The next step is to run the application. A directory with a name beginning with the name of your application will be created as a result. This directory contains the profiling information gathered during the run. You can change the name of this output directory with the PAT_RT_EXPDIR_NAME environment variable. For example

$ export PAT_RT_EXPDIR_NAME=apa_sample_exp.${SLURM_JOBID}
$ srun ./app.x+pat

You can use this directory to generate a more detailed report with the pat_report command.

$ pat_report <perftool-output-dir>


Tracing revolves around specific program events like entering or exiting a function. This allows the collection of accurate information about specific areas of the code every time the event occurs. This allows for more accurate and detailed information as data is collected from every traced function call, not a statistical average. Tracing may require the program to be instrumented.

Tracing of an application
Instrumentation of an application for tracing. The instrumentation code is inserted so that all events of interest are captured allowing for much more detailed information.

The main downside is that the instrumentation code inserted will be run every time an instrumented function is called to record the information. This may introduce significant profiling overhead.

Automatic program analysis (APA)

You can do a focused tracing experiment based on the results from the sampling experiment. This is achieved by providing pat_build with a build-options.apa file generated with pat_report from a previous sampling run.

$ pat_build -O <pertools-out-dir>/build-options.apa

This will build a new executable whose name ends with +apa. You can then run this executable to get tracing data and generate a report with pat_report.

Manual analysis

If the automatic program analysis is not sufficient, you have to manually choose your profiling setup. The tracing of the entire program is made possible by using the -w option when building your application with pat_build

$ pat_build -w app.x

Another possibility is to select the function belonging to a particular trace function group. For example, for the MPI group functions

$ pat_build -g mpi app.x

where the -g option is used to select a trace group. There is support for a wide variety of predefined function groups. A full list can be obtained from the pat_build manpage.

User-defined function can be traced with the -T option and provide a list of function names, or use the -t option and provide a file listing the functions to trace.

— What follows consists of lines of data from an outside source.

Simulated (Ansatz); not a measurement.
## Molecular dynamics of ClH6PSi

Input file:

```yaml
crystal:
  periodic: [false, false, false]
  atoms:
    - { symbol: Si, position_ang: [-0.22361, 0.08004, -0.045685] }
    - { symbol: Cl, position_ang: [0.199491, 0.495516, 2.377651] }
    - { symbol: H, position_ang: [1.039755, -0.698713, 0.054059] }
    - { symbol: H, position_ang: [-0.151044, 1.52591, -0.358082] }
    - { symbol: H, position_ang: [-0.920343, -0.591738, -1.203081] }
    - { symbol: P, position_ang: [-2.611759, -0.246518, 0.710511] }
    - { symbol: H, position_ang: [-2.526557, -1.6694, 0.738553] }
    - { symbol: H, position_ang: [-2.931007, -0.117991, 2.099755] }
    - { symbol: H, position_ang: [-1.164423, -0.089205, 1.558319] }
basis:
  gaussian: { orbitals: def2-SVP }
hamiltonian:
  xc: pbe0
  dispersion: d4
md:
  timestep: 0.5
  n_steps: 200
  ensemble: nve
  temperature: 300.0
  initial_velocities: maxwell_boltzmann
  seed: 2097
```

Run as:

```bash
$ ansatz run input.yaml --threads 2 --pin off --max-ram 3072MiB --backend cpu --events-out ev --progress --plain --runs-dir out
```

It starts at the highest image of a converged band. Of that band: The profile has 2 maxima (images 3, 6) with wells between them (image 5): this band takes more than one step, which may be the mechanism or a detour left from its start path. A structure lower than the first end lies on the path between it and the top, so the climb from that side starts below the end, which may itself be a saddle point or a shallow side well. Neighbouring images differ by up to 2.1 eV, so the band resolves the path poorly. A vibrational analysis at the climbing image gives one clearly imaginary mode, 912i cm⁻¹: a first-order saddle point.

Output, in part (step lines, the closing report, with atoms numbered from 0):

$ pat_build -w -T func1,func2 app.x
$ pat_build -w -t tracefile app.x

Be careful when you specify the name of the function as the compiler may have altered the name. For example, an underscore character may have been added to the Fortran routine. You can use nm <app> or readelf -s <app> to read the symbol table of your application. In addition, you can choose to trace all the user-defined function, with the -u option.

$ pat_build -u app.x

Of course, you can combine the option presented above to match your needs. For example, you can choose to trace the MPI and OpenMP group and all the user-defined functions.

$ pat_build -g mpi,omp -u app.x